What happens to the CI of coefficients in repeated samples? (eq var)

eqvar_data <- data.frame(row_id = seq(1, n_obs, 1)) |>
  slice(rep(row_id, each = reps)) |>
  mutate(
    sim_id = rep(1:reps, n_obs),
    x1 = rep(c(0,1), each = n()/2),
    x2 = runif(n(), min = -1, max = 1),
    y = beta0 + beta1*x1 + beta2*x2 + rnorm(n(), mean = 0, sd = 1)
  ) |>
  arrange(sim_id, row_id) |>
  group_by(sim_id) |>
  nest()

eqvar_data
# A tibble: 1,000 × 2
# Groups:   sim_id [1,000]
   sim_id data              
    <int> <list>            
 1      1 <tibble [100 × 4]>
 2      2 <tibble [100 × 4]>
 3      3 <tibble [100 × 4]>
 4      4 <tibble [100 × 4]>
 5      5 <tibble [100 × 4]>
 6      6 <tibble [100 × 4]>
 7      7 <tibble [100 × 4]>
 8      8 <tibble [100 × 4]>
 9      9 <tibble [100 × 4]>
10     10 <tibble [100 × 4]>
# ℹ 990 more rows
beta_coef <- function(df){
  lm(y ~ x1 + x2, data = df) |>
    tidy(conf.int = TRUE) |>
    filter(term == "x2") |>
    select(estimate, conf.low, conf.high, p.value) 
}
eqvar_data |> 
  mutate(b2_vals = map(data, beta_coef)) |>
  select(b2_vals) |> 
  unnest(b2_vals) |>
  summarize(capture = between(beta2, conf.low, conf.high)) |>
  summarize(capture_rate = sum(capture)/reps)
# A tibble: 1 × 1
  capture_rate
         <dbl>
1        0.953

Sensitivity of CI to tech conditions

Consider the following set up (note the difference in variability):

set.seed(470)
beta0 <- -1; beta1 <- 0.5; beta2 <- 1.5
n_obs <- 100; reps <- 1000

  x1 <- rep(c(0,1), each=n_obs/2)
  x2 <- runif(n_obs, min=-1, max=1)
  y <- beta0 + beta1*x1 + beta2*x2 + 
             rnorm(n_obs, mean=0, sd = 1 + x1 + 10*abs(x2))

Plot of data

What happens to the CI of coefficients in repeated samples? (uneq var)

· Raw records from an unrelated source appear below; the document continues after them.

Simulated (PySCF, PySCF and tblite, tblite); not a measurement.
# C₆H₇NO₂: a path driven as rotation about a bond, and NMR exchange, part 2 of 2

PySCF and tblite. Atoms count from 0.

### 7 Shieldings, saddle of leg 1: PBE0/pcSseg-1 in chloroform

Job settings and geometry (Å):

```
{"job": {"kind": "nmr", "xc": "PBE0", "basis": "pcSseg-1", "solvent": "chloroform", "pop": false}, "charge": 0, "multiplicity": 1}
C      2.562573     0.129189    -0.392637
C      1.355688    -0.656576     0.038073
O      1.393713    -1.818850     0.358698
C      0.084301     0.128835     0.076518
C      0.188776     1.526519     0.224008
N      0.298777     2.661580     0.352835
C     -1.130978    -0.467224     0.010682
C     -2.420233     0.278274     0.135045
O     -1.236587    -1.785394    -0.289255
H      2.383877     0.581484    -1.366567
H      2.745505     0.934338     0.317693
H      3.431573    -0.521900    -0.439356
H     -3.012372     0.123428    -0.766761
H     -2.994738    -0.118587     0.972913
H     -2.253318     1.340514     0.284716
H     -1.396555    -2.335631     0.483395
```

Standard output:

uneqvar_data <- data.frame(row_id = seq(1, n_obs, 1)) |>
  slice(rep(row_id, each = reps)) |>
  mutate(sim_id = rep(1:reps, n_obs), 
         x1 = rep(c(0,1), each = n()/2),
         x2 = runif(n(), min = -1, max = 1),
         y = beta0 + beta1*x1 + beta2*x2 + 
              rnorm(n(), mean = 0, sd = 1 + x1 + 10*abs(x2))  ) |>
  arrange(sim_id, row_id) |>
  group_by(sim_id) |> nest() 
uneqvar_data |> 
  mutate(b2_vals = map(data, beta_coef)) |>
  select(b2_vals) |> unnest(b2_vals) |>
  summarize(capture = between(beta2, conf.low, conf.high)) |>
  summarize(capture_rate = sum(capture)/reps)
# A tibble: 1 × 1
  capture_rate
         <dbl>
1        0.877

Equal variance: type I error?

Another method for thinking about type I error rates. With equal variance, the type I error rate is close to what we’d expect, 5%.

t_test_pval <- function(df){
  t.test(y ~ x1, data = df, var.equal = TRUE) |>
    tidy() |>
    select(estimate, p.value) 
}
set.seed(470)
reps <- 1000
n_obs <- 20
null_data_equal <- 
  data.frame(row_id = seq(1, n_obs, 1)) |>
  slice(rep(row_id, each = reps)) |>
  mutate(
    sim_id = rep(1:reps, n_obs),
    x1 = rep(c("group1", "group2"), each = n()/2),
    y = rnorm(n(), mean = 10, 
               sd = rep(c(1,1), each = n()/2))
  ) |>
  arrange(sim_id, row_id) |>
  group_by(sim_id) |>
  nest()
null_data_equal |> 
  filter(sim_id == 47) |> 
  unnest(cols = c(data)) |> 
  ggplot(aes(x = x1, y = y)) + 
  geom_boxplot() + 
  geom_jitter()

null_data_equal |> 
  mutate(t_vals = map(data,t_test_pval)) |>
  select(t_vals) |> 
  unnest(t_vals) |>
  ungroup(sim_id) |>
  summarize(type1error_rate = sum(p.value < 0.05)/reps)
# A tibble: 1 × 1
  type1error_rate
            <dbl>
1           0.045

Takeaway ideas

  • small takeaway: the linear model condition of equal variance will impact what the actual capture rate is for a confidence interval.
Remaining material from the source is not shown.